That tiny light represented so much more than a single candle flickering in the darkness ...

That candle was the light of hope that at times seems feeble and faint, but will flare and burn brightly when faith is lived ...

My journey that night didn't end in the service ... I remember stepping outside into the cold bitter night ... I looked up at the moon floating in a royal blue sky over majestic snow capped mountains and I felt blessed and loved ...

I drove home and arrived in the door to a ringing phone ... it was urgent - I was needed in the village - I had to get there ... apprehension filled my stomach - such a call on Christmas Eve couldn't be good ... Yet, I went ...

I knocked on the door and heard voices call me in ... I entered the home and was told to wait at the top of the stairs ... I watched as he struggled to walk across the room ... I wept as he wrapped his arms around me and thanked me for "everything" I had done ... I laughed as he told me "this is a special christmas present just for you" ...

Six months earlier he had been burned in an explosion on a fishing vessel ... six months ago he had been given less than a 10% chance of living through the night ... six months ago he had been checked into a bed in a distant burn unit while his family waited and prayed ... six months ago he was expected to die ...

And this night he stood hugging his minister, both men weeping tears of joy and relief ... a walking miracle ...
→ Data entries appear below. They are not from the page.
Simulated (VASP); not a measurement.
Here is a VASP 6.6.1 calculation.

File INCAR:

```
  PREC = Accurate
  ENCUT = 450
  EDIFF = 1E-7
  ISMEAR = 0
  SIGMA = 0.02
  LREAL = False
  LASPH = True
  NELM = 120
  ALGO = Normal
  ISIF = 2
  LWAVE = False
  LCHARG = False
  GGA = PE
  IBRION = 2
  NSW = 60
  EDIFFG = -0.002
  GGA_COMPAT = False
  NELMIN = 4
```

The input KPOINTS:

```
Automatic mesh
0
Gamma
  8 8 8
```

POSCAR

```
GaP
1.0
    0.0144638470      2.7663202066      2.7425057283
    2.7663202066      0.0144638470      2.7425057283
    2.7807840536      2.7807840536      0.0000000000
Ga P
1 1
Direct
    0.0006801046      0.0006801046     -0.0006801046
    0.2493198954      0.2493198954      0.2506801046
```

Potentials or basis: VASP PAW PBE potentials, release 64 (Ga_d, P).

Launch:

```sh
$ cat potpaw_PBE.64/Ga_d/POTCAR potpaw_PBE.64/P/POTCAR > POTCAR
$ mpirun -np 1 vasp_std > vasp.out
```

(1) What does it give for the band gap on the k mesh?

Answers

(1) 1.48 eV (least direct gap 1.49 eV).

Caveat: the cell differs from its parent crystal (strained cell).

I can't even begin to describe the feelings that washed over me in that moment ... I still tear up at the recollection of the moment ... That Christmas Eve under the full moon it seemed that for a moment the whisper of angels wings was very real and wafting over us ...

Tonight looking out at the full moon I can't help but recall that miraculous evening when the Christmas Spirit was very real and very present ... it's an experience I long to feel again ...

1 comment:

My Own Woman said...

My eyes are filled with tears from all the words that you have spoken in this post. Perhaps you are one of the few that have experienced the true joy of Christmas.